President Joe Biden celebrated his 80th birthday today, becoming the first ever octogenarian to serve as commander-in-chief.
Biden is ringing in his eighth decade with a birthday brunch hosted by First Lady Jill Biden, White House press secretary Karine Jean-Pierre said. Yesterday, Biden’s granddaughter Naomi was married on the White House lawn, and family who were in town for the wedding will likely be in attendance.
Biden, who still has not announced whether he plans to run for reelection, has faced concerns over his fitness to serve another term as president. If Biden were reelected, he would be 86 by the end of his second term. (Former President Trump, who recently announced that he will run again in 2024, is no young gun, either—if the 76-year-old were to win, he’d be poised to become the second president to turn 80 in office.)
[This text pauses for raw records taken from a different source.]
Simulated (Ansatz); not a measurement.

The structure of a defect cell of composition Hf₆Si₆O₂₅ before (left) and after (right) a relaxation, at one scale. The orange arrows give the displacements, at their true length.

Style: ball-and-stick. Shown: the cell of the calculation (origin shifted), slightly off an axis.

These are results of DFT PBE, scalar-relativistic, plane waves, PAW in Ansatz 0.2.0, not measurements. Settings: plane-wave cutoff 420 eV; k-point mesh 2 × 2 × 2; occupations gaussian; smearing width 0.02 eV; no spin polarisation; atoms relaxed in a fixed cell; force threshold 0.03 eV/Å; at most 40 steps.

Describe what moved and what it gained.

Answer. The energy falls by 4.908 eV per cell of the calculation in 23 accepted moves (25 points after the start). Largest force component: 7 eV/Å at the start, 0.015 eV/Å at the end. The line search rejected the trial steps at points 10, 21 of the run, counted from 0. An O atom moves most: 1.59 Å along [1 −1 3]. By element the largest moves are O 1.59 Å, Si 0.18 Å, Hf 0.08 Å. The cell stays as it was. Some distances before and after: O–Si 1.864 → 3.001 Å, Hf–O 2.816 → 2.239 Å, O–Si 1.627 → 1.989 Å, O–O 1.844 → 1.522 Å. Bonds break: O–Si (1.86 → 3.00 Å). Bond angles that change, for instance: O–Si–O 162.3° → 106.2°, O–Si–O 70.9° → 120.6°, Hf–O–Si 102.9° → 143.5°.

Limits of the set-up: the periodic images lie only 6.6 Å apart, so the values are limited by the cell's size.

Biden said in an MSNBC interview last month that his age was “a legitimate thing to be concerned about.” Still, he said that his energy level is as high as ever: “I think people should look and say, ‘Does he still have the same passion for what he is doing?’ If they think I do and I can do it, then that’s fine,” he told reporter Jonathan Capehart. “If they don’t, they should vote against me—not against me, they should encourage me not to go. But that’s not how I feel.”
Earlier this week, House Speaker Nancy Pelosi (D-Calif.), who is 82, announced that she would not seek reelection to House leadership. “The hour has come for a new generation to lead the Democratic caucus that I so deeply respect,” Pelosi said in a speech on the House floor on Thursday. House Majority Leader Steny Hoyer (D-N.Y.), 83, will also join the rank and file of Congress, while Majority Whip Jim Clyburn (D-S.C.), 82, will seek a lower-down leadership position.
President Biden also shares a birthday with Judy Woodruff, who, at 76, is stepping down from her position as a PBS NewsHour anchor.
Biden may be the oldest president, but he is far from the oldest politician serving the United States. As my colleague Jacob Rosenberg has noted, Sen. Chuck Grassley (R-Iowa), 88, was reelected earlier this month—he’ll be 95 by the end of his term. Sen. Dianne Feinstein (D-Calif.), who has been plagued by reports of her alleged cognitive decline, is 89.